Hi! I am new to this forum and C++, so my question will probably be very easy to answer for you: (Please note it is not done yet)

I am translating from TrueBASIC a program which will translate binary to interger. Part of it includes having 2 be to the xth power. I have Visual C++ 5, and it says iy should be in this format:

answer = number^exponent (Exactly as in BASIC)

Now, I have already tried this but I cannot get it to work at all. Here is the code:




#include <iostream.h>
#include <string.h>

int main()
{
     int answer, binary, x, number;

     x = -1;
     answer = 0;

     cout << "This program will convert binary numbers into ordinary numbers."<<endl<<endl<<endl<<"What binary number do you want to convert?"<<endl<<"(Please type numbers in one at a time STARTING FROM RIGHT TO LEFT)"<<endl<<"When done, please press any number above 1"<<endl;
     cin >> binary;
     while (binary < 2)
     {
          x = x + 1;
          if (binary == 0){
               cout << "0"<<"           ";}
          else{
               cout << "1"<<"           ";
               number = 2^x;  //here is the problem!
               answer = answer + number;}
          cout << answer<<endl;
          cin >> binary;
     }
     cout <<endl<<endl<<endl<<"The final answer is:  "<<answer<<endl;
return 0;
}


Is there anything I should include? I have already tried math.h, yet it does not solve the problem.
Avatar of efn
efn

You have been led astray by whoever told you you could use the same kind of exponentiation expressions as in BASIC.

In C and C++, ^ is the bitwise exclusive-or operator and there is no exponentiation operator.
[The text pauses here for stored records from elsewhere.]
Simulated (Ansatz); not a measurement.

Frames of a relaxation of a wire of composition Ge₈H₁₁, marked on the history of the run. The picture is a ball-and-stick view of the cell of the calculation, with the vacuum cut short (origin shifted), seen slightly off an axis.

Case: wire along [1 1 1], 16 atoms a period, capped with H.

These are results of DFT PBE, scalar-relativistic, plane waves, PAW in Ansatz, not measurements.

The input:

You can use the library facility pow to raise a number to a specified power.  It operates on doubles (a floating-point type) and returns a double.

See:

http://www.acm.uiuc.edu/webmonkeys/book/c_guide/2.7.html#pow

You will need to include math.h to use it.

For powers of 2, you could also use the left-shift operator <<.  Shifting 1 left n places gives you 2 to the nth power.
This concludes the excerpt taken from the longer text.